What is a suspension bridge?

A suspension bridge is designed to carry road and rail traffic, often over great distances in a single span, to connect communities. The roadway is suspended from two long cables that straddle the towers. The weight of the bridge and the traffic is held by the cable being anchored at each end.

Early suspension bridges were made from rope and vines, some with wooden walkways, to transverse rivers and valleys. Over the last two centuries advances in the strength of steel and design innovations from leading engineers have created many bridges of over 1,000m in a single span.

The most iconic suspension bridge is the Golden Gate in San Francisco which was opened in 1937.

FAQ

What are the most iconic suspension bridges?

These famous suspension bridges set new standards: Thomas Telford’s Menai Straits Bridge to Anglesey (1826), the Brooklyn Bridge (1883) in New York, the Golden Gate Bridge (1927) in San Francisco, and the Severn Bridge (1966) connecting England and Wales.

How do you build a suspension bridge?

The towers are built first, sometimes on piers in the river bed.

The anchorages or abutments are formed at each end.

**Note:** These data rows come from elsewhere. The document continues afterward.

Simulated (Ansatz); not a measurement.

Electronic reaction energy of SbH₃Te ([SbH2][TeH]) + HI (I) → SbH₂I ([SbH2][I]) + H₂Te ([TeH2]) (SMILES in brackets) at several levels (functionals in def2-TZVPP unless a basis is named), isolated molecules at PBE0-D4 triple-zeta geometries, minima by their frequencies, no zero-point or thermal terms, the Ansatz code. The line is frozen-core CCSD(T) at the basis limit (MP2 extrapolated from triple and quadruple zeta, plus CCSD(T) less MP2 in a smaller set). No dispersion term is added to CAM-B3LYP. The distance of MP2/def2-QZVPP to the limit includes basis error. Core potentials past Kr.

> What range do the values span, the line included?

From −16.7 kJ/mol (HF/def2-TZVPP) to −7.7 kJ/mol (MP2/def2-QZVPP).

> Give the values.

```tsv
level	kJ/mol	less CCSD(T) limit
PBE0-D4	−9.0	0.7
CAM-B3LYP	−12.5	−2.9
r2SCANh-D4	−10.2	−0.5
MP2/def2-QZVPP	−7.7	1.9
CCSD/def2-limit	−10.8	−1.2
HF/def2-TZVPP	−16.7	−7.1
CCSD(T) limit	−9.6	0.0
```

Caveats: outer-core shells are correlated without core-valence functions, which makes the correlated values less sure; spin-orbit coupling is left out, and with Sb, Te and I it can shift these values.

Then the cable is constructed by a wheel that takes wires back and forth from anchorage to anchorage over the towers. The thousands of individual wires are collected into bundles and compacted into two large, main cables.

Hangers are suspended vertically from the main cable.

Deck sections are then lifted up, connected to the hangers and welded together to form a continuous girder or roadway.

The road and rail surfaces are formed and the bridge opened for use.

What is the world's longest span suspension bridge?

The world record main span is the Çanakkale 1915 Bridge across the Dardanelles in Turkey, which set a new record of 2,023m in 2022. It surpassed the 1,991m-long Akashi-Kaikyo Bridge in Japan.

The evolution of suspension bridges

In 1997, ten years after Bill Brown had been approached by the Societa Stretto di Messina to lead the Messina Bridge design project, he presented an evolution of suspension bridge building in five distinct stages to an engineering conference in Rome. He concluded with his plans for the crossing over the Messina Strait and named his presentation ‘The Road to Messina’.

Bill opened with a brief history of suspension bridge design, with the early nineteenth century schemes Menai Straits which used wrought-iron chains and linked eyebars. Then came Roebling’s iconic Brooklyn Bridge in New York and the riveted lattice-truss designs of vast American bridges. He presented the designs of the bridges he had played a major role in, from the new welded plate box decks of Severn and Bosphorus to the multi-box proposals for the Messina Bridge and Çanakkale Dardanelles.

© Stretto Di Messina

The future of suspension bridges

Bill Brown was constantly aware of the need for future advancements, declaring that: “Our objective must be to span distance more successfully than ever before, setting new standards in design and construction. It is our duty as designers and engineers to recognise, scrutinise and exceed past achievements.”

He set new standards particularly with his designs for the Severn Bridge and proposed Messina Crossing. He was undoubtedly ahead of his time with his innovative thinking. The Severn-type box girder deck has become a standard across the world and bridges with twin box decks, first conceived by Bill, are now being constructed.

He saw the probability of vast multi-spans across the Gibraltar Straits, ultra-long single spans in Turkey and the Far East. He recognised that with new, stronger steels there would be opportunity to span even greater distances. He planned bridges that combined of the benefits of suspension bridge design with those of cable-stayed and they have started to be realised.

We can only hypothesise on the future length of single spans. Messina, at 3,300m, is fully-designed and ready for the political will and financial strength to enable construction. Other ultra-long spans will surely follow and maybe 5,000m will be attainable in the future. Those engineers that follow in Bill’s footsteps, that match his technical ability and vision, will progress the profession and achieve greater distances distances in their bridge designs.